Midterm B - Fri 20, Dec 2019

Scientific Programming - Data Science @ University of Trento

Download exercises and solution

Introduction

You can take this midterm ONLY IF you got grade >= 16 in Part A midterm.

What to do

1. Download sciprog-ds-2019-12-20-exam.zip and extract it on your desktop. Folder content should be like this:

sciprog-ds-2019-12-20-FIRSTNAME-LASTNAME-ID
    exam-2019-12-20.ipynb
    theory.txt
    linked_list.py
    linked_list_test.py
    bin_tree.py
    bin_tree_test.py
    jupman.py
    sciprog.py

2. Rename sciprog-ds-2019-12-20-FIRSTNAME-LASTNAME-ID folder: put your name, lastname an id number, like sciprog-ds-2019-12-20-john-doe-432432

From now on, you will be editing the files in that folder. At the end of the exam, that is what will be evaluated.

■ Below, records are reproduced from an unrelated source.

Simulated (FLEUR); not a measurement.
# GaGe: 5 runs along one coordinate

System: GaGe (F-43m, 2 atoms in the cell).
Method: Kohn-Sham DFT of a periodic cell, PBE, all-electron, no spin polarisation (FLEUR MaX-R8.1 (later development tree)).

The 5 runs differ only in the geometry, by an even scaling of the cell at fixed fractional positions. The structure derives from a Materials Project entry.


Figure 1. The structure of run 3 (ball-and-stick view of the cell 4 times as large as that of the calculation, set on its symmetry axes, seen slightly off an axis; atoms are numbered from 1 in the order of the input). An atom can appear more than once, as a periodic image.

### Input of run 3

3. Edit the files following the instructions in this worksheet for each exercise. Every exercise should take max 25 mins. If it takes longer, leave it and try another exercise.

4. When done:

• if you have unitn login: zip and send to examina.icts.unitn.it/studente

• If you don’t have unitn login: tell instructors and we will download your work manually

Part B

B1 Theory

Write the solution in separate ``theory.txt`` file

B1.1 Complexity

Given a list 𝐿 of 𝑛 elements, please compute the asymptotic computational complexity of the following function, explaining your reasoning.

def my_fun(L):
    R = 0
    for i in range(len(L)):
        for j in range(len(L)-1,0,-1):
            k = 0
            while k < 4:
                R = R + L[j] - L[i]
                k += 1
    return R

B1.2 Data structure choice

Given an algorithm that frequently checks the presence of an element in its internal data structure. Please briefly answer the following questions:

1. What data structure would you choose? Why?

2. In case entries are sorted, would you use the same data structures?

B2 LinkedList

Open a text editor and edit file linkedlist.py

You are given a LinkedList holding pointers _head, _last, and also _size attribute.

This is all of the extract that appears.